CAMBRIDGE, England, Nov. 22 (UPI) -- Portrayed as the big bad wolf of U.S. foreign policy, Paul Wolfowitz and the supposed "neo-con cabal" continue to inspire deep suspicion and fear among both the liberal left and the conservative right. But Cambridge professor and author Brendan Simms has different ideas about why we should be afraid.
The "near-demonic hatred" of the neoconservatives today represents a "veiled expression of anti-Americanism that is almost without parallel," the history professor said in an interview with United Press International.
"It tends to bring out even among people who don't see themselves as particularly anti-American a very strong animus;" an animus that hints to a widening schism in trans-Atlantic relations, and according to Simms, "enables people to say I'm not anti-American, it's just the neo-cons I don't like."
Speaking at the inauguration of The Henry Jackson Society at Cambridge University earlier in the week, Simms analyzed the neo-con quandary: why all the hatred surrounding them and who exactly are the neo-con werewolves we are all so quick to vilify?
A familiar portrait painted of the neo-cons is one of a radical Republican Jewish band of conspirators who have "hijacked" the Bush administration as a means of self-aggrandizement while pursuing their own interests on a "Middle East agenda."
Talking to this dispassionate academic in a book-cluttered office in Southeast England however, a very different picture emerges.

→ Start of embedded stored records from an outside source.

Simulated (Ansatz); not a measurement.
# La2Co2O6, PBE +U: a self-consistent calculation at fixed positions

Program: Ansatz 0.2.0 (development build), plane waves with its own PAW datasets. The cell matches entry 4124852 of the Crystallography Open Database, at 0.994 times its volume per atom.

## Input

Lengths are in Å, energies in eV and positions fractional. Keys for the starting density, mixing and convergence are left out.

"Critics make great play of the fact that so many of the neo-cons are Jewish or linked to Israeli organizations and lobbies in the U.S.," Irish-born Simms told UPI.
"I think they see the whole issue back to front. They support Israel not because they are Jewish but because they see Israel as the only democratic state in a region of theocracies and dictatorships."
He qualifies this by stating that Henry "Scoop" Jackson (1912-1983)-- the long-serving senator from the state of Washington and in whose tradition of "cultural centrism, compassionate economics, strong defense and the aggressive promotion of human rights" the most influential neo-cons of today emerged -- was neither Republican nor Jewish. The student society is named after the Washington state-born senator to "promote the values that Jackson stood for."
Simms is keen to challenge any untruths about the neo-con position, and he stressed to UPI the objectives of his society.
"One of the points we try to make in the Henry Jackson society is to show that actually many of the ideas considered to be neoconservative are actually ideas that come very much from within the mainstream tradition of U.S. foreign policy."
In the speech he delivered to the students of the society, the historian sought to dispel some commonly held myths about neoconservativism by placing the movement in a larger context.
Simms began by sketching to his audience the foreign policy backdrop against which the neoconservative strand of U.S. foreign policy first emerged. The author of "Unfinest Hour: How Britain helped to destroy the Balkans," recalled his visit to the United States and his encounter with one of the most prominent neoconservatives in the Pentagon - Richard Perle, who resigned in February.
As part of his research into the subject of his book, Simms interviewed Perle, assistant secretary of Defense under Ronald Reagan and a fierce critic of Britain's Bosnia policy in the 1990s. Britain's "betrayal in the Balkans" as described by Simms, is a significant springboard into the neo-con debate because it represents the first significant split in U.S.-European foreign policy in the post-Cold War period.
The British "malice" of then-Foreign Secretary Douglas Hurd and his Tory colleagues who refused to act in the former Yugoslavia "stands alongside Munich and Suez as a great Conservative foreign policy disaster," Simms argues in his book.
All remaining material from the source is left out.